Greetings, dear ones, on still another cold beautiful morning.
I was wrong yesterday when I mentioned it looked overcast. It was simply too early for the sun to lighting up the place. It was actually clear all day yesterday.
I have a building project to knock out by the end of the week. It involves setting up a shed with some extensions. Hey…maybe I’ll also stick on a shot of that shed just to help you visualize.
OK…please have a nice day.
Love, Dad/Ray.
I have a pretty good hunch that our transition from time to eternity will carry with it some incredible revelations that we never could have dreamed of. There’s scriptural support for that hunch too (1 Corinthians 2:9). But for the time being, I think it is quite proper for us to dream, wonder, and contemplate some of the content of those revelations before we get there. This verse alone opens up a massive bank of questions, wonder, and marvel at the magnitude, wisdom, and omnipotence of Creator God. Think of it. “By faith we understand that the universe was formed at God’s command, so that what is seen was not made out of what was visible” (11:3).

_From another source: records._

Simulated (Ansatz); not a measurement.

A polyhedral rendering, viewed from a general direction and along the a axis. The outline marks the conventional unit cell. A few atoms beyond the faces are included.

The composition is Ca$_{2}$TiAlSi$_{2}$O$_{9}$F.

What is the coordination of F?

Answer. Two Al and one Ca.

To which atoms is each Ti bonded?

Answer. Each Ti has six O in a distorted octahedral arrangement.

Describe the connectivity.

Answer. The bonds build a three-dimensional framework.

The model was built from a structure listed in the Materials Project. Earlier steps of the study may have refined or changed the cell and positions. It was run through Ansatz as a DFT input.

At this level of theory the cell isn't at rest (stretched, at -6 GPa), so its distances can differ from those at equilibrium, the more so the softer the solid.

Hang for a moment on that word “visible.” God is invisible. The Bible defines Him as Spirit. If without Him there was not anything made that was made (John 1:3), does it not follow that everything is made out of God? A narrow-minded physicist would likely object and pass such an idea off as a bunch of #+@!! He might point out that “we are quite aware that all things are composed of atoms that are arranged in different configurations so as to determine the nature and quality of matter.” I know I’ve talked about this kind of thing before, but I think it is worth repeating—and it just makes a lot of sense to me that if we can recognize God as Author of the MICROCOSM (infinitely small, invisible), it’s easy to embrace Him as Author of the MACROCOSM (infinitely big, visible). I would like to reply, “Dear Mr. Physicist: How well do you really see atoms? And if you could see them clearly, can you tell me what in the world makes them stick together and work the way they do? What makes those little protons, neutrons, and electrons obit around the nucleus? Why is there even movement? What are those protons and their relatives made from? And do you think you could ever create even one atom?—out of nothing? Anyway, it seems to me that all you know are some characteristics of atoms rather than what really makes them exist.”
“For by him all things were created: things in heaven and on earth, visible and invisible, whether thrones or powers or rulers or authorities; all things were created by him and for him. He is before all things, and in him all things hold together” (Colossians 1:16-17). “For in him we live and move and have our being” (Acts 17:28).
Before I sign off let me draw your attention to verse 13. It encompasses the 7 names of role models that have been mentioned so far in this “Faith Hall of Fame” (Abel, Enoch, Noah, Abraham, Isaac, Jacob, and Sarah). “All these people were still living by faith when they died.” I choose to accept this standard as my personal priority job description—to do what I can to continue living by faith. I’m not dead yet—but it can’t be very far away.